I was one of these thousands of so-called Bonnaroovians, road-tripping more than 34 hours for my first music festival in the pursuit of a literal dream of mine: seeing McCartney in the flesh. My $300 ticket seemed reasonable enough for this achievement.
I didn’t grasp at the time that the journey would entail more than the price of a general admission ticket. Bonnaroo is an experience in itself — a dusty, sunny, bustling hippie-fest that tests your ability to effectively mill through a crowd, interpret vegan food menus, keep a straight face no matter what clothing — or lack thereof — passersby might wear, and tolerate heat, mud, and absence of plumbing.
But Coralville native Rachel Egerton, who went to Bonnaroo with her boyfriend, Ryan Orr, said the sum of the festival was greater than its not-so-glamorous parts.
“It could have been awful because it was hot, it was uncomfortable, we smelled, [and] oh my goodness, the Port-a-Potties,” she said. “But I don’t know; it was just a feel-good place. We’re all roughing it, but everyone’s in such a great mood. And the music of course was fantastic, there were some amazing performances.”
Inspired to attend Bonnaroo for the first time by the presence of the Local Natives, among other performers, Orr said the festival contrasted with his previous concert experiences, including Chicago’s Lollapalooza.

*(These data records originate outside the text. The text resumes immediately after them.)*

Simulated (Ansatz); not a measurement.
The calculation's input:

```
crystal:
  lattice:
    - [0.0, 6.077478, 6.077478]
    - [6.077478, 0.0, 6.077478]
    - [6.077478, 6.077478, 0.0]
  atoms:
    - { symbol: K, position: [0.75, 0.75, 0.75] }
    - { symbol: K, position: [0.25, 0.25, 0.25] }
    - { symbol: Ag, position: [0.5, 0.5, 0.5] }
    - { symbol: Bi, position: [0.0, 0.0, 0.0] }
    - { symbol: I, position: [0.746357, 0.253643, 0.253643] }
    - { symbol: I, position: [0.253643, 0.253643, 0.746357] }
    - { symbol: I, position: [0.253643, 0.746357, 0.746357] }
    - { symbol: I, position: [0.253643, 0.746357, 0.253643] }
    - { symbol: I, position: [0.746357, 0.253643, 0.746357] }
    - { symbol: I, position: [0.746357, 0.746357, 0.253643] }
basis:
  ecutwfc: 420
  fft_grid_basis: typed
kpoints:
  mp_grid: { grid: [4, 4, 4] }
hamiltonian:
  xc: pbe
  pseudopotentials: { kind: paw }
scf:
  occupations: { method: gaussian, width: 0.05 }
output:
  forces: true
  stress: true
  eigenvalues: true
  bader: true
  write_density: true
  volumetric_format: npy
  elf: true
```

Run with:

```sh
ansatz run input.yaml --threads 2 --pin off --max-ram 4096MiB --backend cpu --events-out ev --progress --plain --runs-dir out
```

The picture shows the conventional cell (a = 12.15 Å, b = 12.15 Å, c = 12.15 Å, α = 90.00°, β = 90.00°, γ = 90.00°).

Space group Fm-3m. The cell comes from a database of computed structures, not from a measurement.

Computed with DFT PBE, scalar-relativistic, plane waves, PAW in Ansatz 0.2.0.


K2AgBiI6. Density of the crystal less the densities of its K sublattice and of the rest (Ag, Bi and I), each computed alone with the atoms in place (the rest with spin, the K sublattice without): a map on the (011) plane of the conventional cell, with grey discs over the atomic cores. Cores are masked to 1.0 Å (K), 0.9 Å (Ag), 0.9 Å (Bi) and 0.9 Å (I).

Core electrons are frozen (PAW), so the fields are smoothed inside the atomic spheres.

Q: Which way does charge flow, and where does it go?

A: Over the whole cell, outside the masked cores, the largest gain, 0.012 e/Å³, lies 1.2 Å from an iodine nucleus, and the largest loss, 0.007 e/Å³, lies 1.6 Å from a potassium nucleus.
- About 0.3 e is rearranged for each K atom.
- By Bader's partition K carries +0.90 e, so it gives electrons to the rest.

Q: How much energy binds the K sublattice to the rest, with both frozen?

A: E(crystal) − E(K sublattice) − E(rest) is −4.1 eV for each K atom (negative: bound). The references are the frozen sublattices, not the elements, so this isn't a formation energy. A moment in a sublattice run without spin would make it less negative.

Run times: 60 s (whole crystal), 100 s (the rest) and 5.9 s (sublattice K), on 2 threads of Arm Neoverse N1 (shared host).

“Bonnaroo’s on a different level,” he said. “At Lollapalooza, it’s restrained a little bit, and everything’s kind of kept in check, but at Bonnaroo, it’s a free-for-all, sort of. There’s so much to take in … It’s a good feeling from everyone.”
It’s hard to talk about Bonnaroo without at least mentioning the pervasive illicit drug use — it is often praised as a Woodstock-equivalent show, after all. Rather than restricting drugs, Bonnaroo staff spend more time encouraging festival-goers to avoid dehydration, a legitimate cause when patrons — intoxicated or not — are waiting on their feet for Paul McCartney for approximately four hours, or Macklemore and Ryan Lewis in stark 90-degree sunlight for two and a half like me.
Egerton, a Kirkwood College student and West High graduate, said she found the music scene at Bonnaroo to be reminiscent of Iowa City’s, especially considering a dozen or so of the festival’s acts — such as Kendrick Lamar, the Tallest Man on Earth, and Preservation Hall Jazz Band — have performed in Iowa City within the last few months.
“I think the genres and the tastes are really similar [between Bonnaroo and Iowa City],” Egerton said. “Especially for our age group, I feel like people are really in touch with what good music is.”
UI junior Julia Cartwright, my “partner in crime” at Bonnaroo, said the festival was an ideal venue for discovering new musicians, whether they’re hip-hop, rock, folk, or alternative artists.
“So many bands that play at Bonnaroo are little known or up-and coming,” she said. “And most of them are really talented musicians even if you don’t like their music. It’s a great way to learn about new bands, and in turn for bands and artists to reach out to new people.”
Cartwright said she found she was able to relate to her fellow festival-goers more than she had anticipated.
“The audiences were really eclectic,” she said. “You would get students like us, people who took time off from their day job, kids, or people in their 70s. It was a really fun mix.”
The environment of Bonnaroo had its physical effects, but the emotional ones were truly memorable. The excitement of seeing Macklemore perform “Thrift Shop” in a fur coat in Tennessee humidity, the heartwarming sight of a leukemia survivor being brought onstage with Edward Sharpe and the Magnetic Zeroes, and, of course, the three heart-stopping, gut-wrenchingly perfect hours of McCartney, singing, rocking, and smiling along to the music I thought I would only ever hear from a stereo. I regret not a single exhausted, elated tear — for which there were many.
I now eagerly await the announcement of next summer’s lineup this winter. But no matter the headliners, Orr and Egerton said you will find them at Bonnaroo 2014.
“I don’t even question what [the lineup] will be because, like it or not, I’m pretty sure it’ll be a good time,” Orr said.
“It was so worth it,” Egerton concurred. “I already want to go back.”